Dubai-based brokerage firm Allsopp & Allsopp is claiming UAE property portals are exaggerating the supply of properties on the local market.
Allsopp & Allsopp CEO Lewis Allsopp says online property sites such as Dubizzle and Property Finder are manipulating their listings to make it look like there are more properties available than there actually are.
“A quick search online shows 214 properties listed on Dubizzle for Al Reem Villas, Arabian Ranches, however when we look into what is actually available for sale and then funnel it down to what you can actually move into as an end user today, there is only 16 properties available to view,” Allsopp says.
“So only seven per cent of what is listed on the property portals is really available to move into today,” Allsopp says.
Allsopp argues the portals are feeding a misconception that there is an oversupply in the market. He says claims there is an oversupply of property and too many developments in the pipeline are patently false.
“We are already beginning to see demand outstrip supply as the availability of listed properties for sale continues to decrease,” he says.

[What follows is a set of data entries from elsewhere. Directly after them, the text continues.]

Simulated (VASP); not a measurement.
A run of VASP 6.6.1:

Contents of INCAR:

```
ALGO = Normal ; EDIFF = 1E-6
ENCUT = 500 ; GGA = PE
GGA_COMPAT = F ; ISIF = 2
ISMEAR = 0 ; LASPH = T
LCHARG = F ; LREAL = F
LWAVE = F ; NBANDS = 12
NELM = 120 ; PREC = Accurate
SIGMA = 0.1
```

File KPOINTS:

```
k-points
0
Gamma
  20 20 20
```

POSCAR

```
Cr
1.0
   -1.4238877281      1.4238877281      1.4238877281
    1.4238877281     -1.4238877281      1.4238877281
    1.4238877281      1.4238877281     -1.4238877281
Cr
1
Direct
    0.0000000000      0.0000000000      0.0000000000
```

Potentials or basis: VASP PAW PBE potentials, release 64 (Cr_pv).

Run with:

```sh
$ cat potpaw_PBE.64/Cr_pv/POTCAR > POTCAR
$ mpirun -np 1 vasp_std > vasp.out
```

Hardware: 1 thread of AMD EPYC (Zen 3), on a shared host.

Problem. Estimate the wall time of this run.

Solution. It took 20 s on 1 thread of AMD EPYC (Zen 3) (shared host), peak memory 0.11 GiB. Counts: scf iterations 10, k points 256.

“Oversupply would be the first thing to show the market is in trouble but the fact is we are facing the exact opposite scenario – we’re actually struggling to find units for the demand.”
For example Allsopp points to the Dubai Marina, where there are just over 1500 owners who have advised they would like to sell or are thinking about selling registered on Allsopp & Allsopp’s books.
“However we only actively have and are ready to move on a total 108 units as these are the only apartments that ready for an end user to move in,” Allsopp says.
“You then would need to dwindle this down to location, price range, developer and aesthetics of the property before a buyer is left with a choice of only a handful of properties they would realistically consider.
“The reality is even if there is a lot if units being built, there still isn’t a lot of choice for the end user.”
Allsopp & Allsopp’s February sales figures show 52 per cent of the properties it sold last month were on the market for less than two weeks.
Many developers have either slowed down construction or delayed the launch of new projects this year. With demand continuing at peak levels and continued low supply, Allsopp predicts this will lead to an increase in property prices.